# Information Theory

I put this on my website a long time ago, maybe around 1997, as an HTML page. This is it moved to my blog.

### Introduction

Information is a property of data. A piece of data holds more information if its content is less expected. ‘Man bites dog’ contains more information than ‘Dog bites man’

The arrival of each new piece of data is an event. Intuitively, if the event is certain then it provides no information. If it impossible then it provides infinite information. We may represent the Information numerically by using the equation I = log(1/p), sometimes written as I = -log(p), where p is the probability of an event occurring and I is the information provided by that event. This equation satisfies our intuitive ideas about information by providing a value of zero for a certain event and infinity for an impossible event. The value I will never be negative. The base of the logarithm is chosen arbitrarily.

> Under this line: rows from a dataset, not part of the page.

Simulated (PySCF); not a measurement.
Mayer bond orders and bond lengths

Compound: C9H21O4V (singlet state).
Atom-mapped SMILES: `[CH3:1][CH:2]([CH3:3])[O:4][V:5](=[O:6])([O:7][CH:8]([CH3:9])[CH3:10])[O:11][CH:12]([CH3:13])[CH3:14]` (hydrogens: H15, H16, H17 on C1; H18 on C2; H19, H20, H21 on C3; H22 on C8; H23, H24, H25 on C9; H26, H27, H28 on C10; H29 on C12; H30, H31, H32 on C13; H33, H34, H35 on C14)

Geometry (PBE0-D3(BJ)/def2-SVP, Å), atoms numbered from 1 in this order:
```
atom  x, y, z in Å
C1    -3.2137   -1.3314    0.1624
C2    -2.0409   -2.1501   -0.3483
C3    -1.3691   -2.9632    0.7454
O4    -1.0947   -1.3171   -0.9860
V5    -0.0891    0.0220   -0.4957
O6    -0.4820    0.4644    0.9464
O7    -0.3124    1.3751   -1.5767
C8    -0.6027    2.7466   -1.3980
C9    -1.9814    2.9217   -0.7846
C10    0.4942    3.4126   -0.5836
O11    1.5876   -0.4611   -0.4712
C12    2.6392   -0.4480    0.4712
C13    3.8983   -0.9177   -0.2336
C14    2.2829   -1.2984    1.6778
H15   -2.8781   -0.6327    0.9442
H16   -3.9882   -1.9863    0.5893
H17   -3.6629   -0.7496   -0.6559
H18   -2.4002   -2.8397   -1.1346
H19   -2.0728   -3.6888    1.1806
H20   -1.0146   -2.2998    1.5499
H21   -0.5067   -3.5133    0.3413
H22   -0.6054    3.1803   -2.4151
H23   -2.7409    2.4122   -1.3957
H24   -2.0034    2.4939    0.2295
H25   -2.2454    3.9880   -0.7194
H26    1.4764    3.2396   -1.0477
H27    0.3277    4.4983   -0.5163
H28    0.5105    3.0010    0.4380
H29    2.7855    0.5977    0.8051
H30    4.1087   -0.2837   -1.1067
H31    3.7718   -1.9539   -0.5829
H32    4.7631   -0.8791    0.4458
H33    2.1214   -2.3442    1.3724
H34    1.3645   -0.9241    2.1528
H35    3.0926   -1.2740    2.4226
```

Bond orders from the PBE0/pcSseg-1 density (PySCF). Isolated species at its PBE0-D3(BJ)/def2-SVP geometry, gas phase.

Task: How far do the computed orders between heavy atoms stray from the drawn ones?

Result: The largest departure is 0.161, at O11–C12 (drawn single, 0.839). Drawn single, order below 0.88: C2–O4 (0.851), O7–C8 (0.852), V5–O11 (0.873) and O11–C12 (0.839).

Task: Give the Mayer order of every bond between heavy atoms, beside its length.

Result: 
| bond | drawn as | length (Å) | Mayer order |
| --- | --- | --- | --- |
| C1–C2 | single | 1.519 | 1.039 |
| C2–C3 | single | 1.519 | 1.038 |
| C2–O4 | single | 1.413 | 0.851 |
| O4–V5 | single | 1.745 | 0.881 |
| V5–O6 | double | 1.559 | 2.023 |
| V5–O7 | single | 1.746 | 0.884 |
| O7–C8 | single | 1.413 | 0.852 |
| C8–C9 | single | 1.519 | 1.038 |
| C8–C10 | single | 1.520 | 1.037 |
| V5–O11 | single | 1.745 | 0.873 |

### Bits as units of Information

When using logarithms of base 2 to calculate Information, e.g. I = log2(1/p), a value of 1 for I indicates that the event provides enough information to answer a simple yes/no question. There are obvious similarities with the binary system of 1s and 0s. Therefore telecommunications and computer scientists often use base 2 logarithms and refer to each unit of Information as a bit.

In theory any item of information could be conveyed by answering the correct series of yes/no questions. An efficient use of binary storage therefore asks the smallest necessary number of such yes/no questions.

### Information in a system (Entropy)

The amount of information in a system is a measure of the number of possible states which it may have. A more disorganised system with more possible states has greater information and is said to have greater Entropy. Systems tend towards greater entropy, thus becoming more disorganised. The classic example is that of a volume of gas which tends to maximise its entropy.

Note that the amount of entropy in the universe can only increase. A system can only become more organised at the expense of increased disorder elsewhere, generally as a dissipation of heat due to work.

### Information capacity

The information capacity of a data store is a measure of how many different states it can be in. For instance, an 8-bit byte can store 8 1s or 0s, in 256 possible combinations. 8 = log2(1/(1/256)) = log2(256). Note that some amount of power is always required to maintain the integrity of any data store because, like any system, it will tend towards disorder.

Similarly, the information capacity of a communications channel is a measure of how many states it can be in during a given time period, stated in bits per second. This is a theoretical maximum capacity which depends on the physical properties of the channel rather than the particular method of coding the data. In theory the channel would actually convey information at the maximum capacity if the data was coded in the most compacted form possible.

### Signal to noise ratio

Information theory matured in the field of telecommunications, where all communications channels contain some amount of useless noise.

The term is now often used slightly differently to refer to how compactly a message expresses its information. The English language has a high signal-to-noise ratio because in theory many letters and words could be omitted without the reader understanding less.